Adjacent Meanings: LFLs


You’ve probably seen the Little Free Library crates more and more over the past few years. The book equivalent of “leave a penny, take a penny,” these simple do-it-yourself boxes of free books have spread from one open-air Wisconsin porch to more than 10,000 locations worldwide. The original goal had been to surpass the amount of libraries started by Andrew Carnegie—2,509. And as communities saw themselves coming together around these boxes of free books, more and more have taken on the pleasure of hosting one of these Little Free Libraries.

This all started with Todd Bol, a guy out in Wisconsin who, on a whim, built a wooden box out of an old garage door, filled it with books, and left it at the end of his yard. He nailed a “FREE BOOKS” sign to it and dedicated it to his mother. His neighbors loved it, and the word seemed to spread like wildfire.

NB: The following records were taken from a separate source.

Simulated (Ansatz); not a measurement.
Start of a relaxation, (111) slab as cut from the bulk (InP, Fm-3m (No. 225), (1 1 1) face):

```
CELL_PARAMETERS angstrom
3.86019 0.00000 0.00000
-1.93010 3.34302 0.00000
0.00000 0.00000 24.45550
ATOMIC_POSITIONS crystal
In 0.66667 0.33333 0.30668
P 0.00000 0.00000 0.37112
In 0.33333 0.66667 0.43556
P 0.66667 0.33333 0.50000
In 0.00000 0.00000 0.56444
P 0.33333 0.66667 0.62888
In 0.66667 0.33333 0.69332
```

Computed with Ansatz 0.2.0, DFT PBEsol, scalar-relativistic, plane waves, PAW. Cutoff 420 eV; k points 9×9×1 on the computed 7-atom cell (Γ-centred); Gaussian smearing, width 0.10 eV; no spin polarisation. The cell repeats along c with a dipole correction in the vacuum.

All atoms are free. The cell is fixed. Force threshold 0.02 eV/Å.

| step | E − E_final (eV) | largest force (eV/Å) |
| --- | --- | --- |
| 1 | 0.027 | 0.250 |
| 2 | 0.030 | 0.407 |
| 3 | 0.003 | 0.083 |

Todd gave a TEDx talk in 2013, where he said that people would express their gratitude over the free library, saying “I’ve met more neighbors in 5-7 days than I have in 20-30 years.” This seems to be the true thrust of the LFL movement. Reading has seemingly become a passive hobby. The internet has perpetuated a sort of at-arms-length approach to interacting with texts, the only resource available being fan forums or certain websites’ comments section. There aren’t many book clubs around and the numbers of libraries on the whole have been dwindling. Many library budgets have been slashed, a community centered around print books just doesn’t seem that important to lawmakers in lean times. Social connections have been routinely found to be tied to positive emotions, seen in plenty psychological studies and just plain common sense. And these Little Free Libraries are a fantastic way to draw people who already live near each other together through similar ideas in these books.

Fortunately we have a Little Free Library here on campus, right outside of the College Center. Its number 9247 if you’re looking for it on the LFL website. The library is a relatively new addition to our campus, a holdover from the “Book Places” exhibit held in the Loyola Notre Dame library last year. The exhibit was curated by Dr. Jean Lee Cole and her EN 379 Novel In America class. Multiple Loyola students, both graduated and current, played key roles in getting our Little Free Library to where it is today, including Cooper Davis and Courtney Cousins. The library is now in the hands of the Loyola Literary Society, including members Sean Creedon and Wes Peters who, along with Dr. Melissa Girard, have taken on the task of restocking our precious pile of books as necessary.

While it might seem silly to host a free box of books when the massive Loyola/Notre Dame library is just a few minutes away, Loyola’s participation in a movement of this nature is symbolic, yet critical. We can’t simply sit back and clap for those who organize these libraries. No, solidarity is the key to moving forward. The higher education stamp of approval on the free libraries is not exactly necessary, but helps give the LFLs everywhere extra thrust. Plus, the act of reading a print book should be endorsed at all times. Dr. Cole, when positioning the Little Free Libraries against the internet, commented “the pleasures of losing oneself in a book, reading for hours, seems to have been lost in this era of continuous stimulation and distraction.”

The mission statement of the Little Free Library movement is listed as thus: “To promote literacy and the love of reading by building free book exchanges worldwide, and to build a sense of community as we share skills, creativity and wisdom across generations.” These LFLs are something everyone should check out more, especially since we have the privilege of having one right on our campus.

(photo Lisa Potter / The Greyhound)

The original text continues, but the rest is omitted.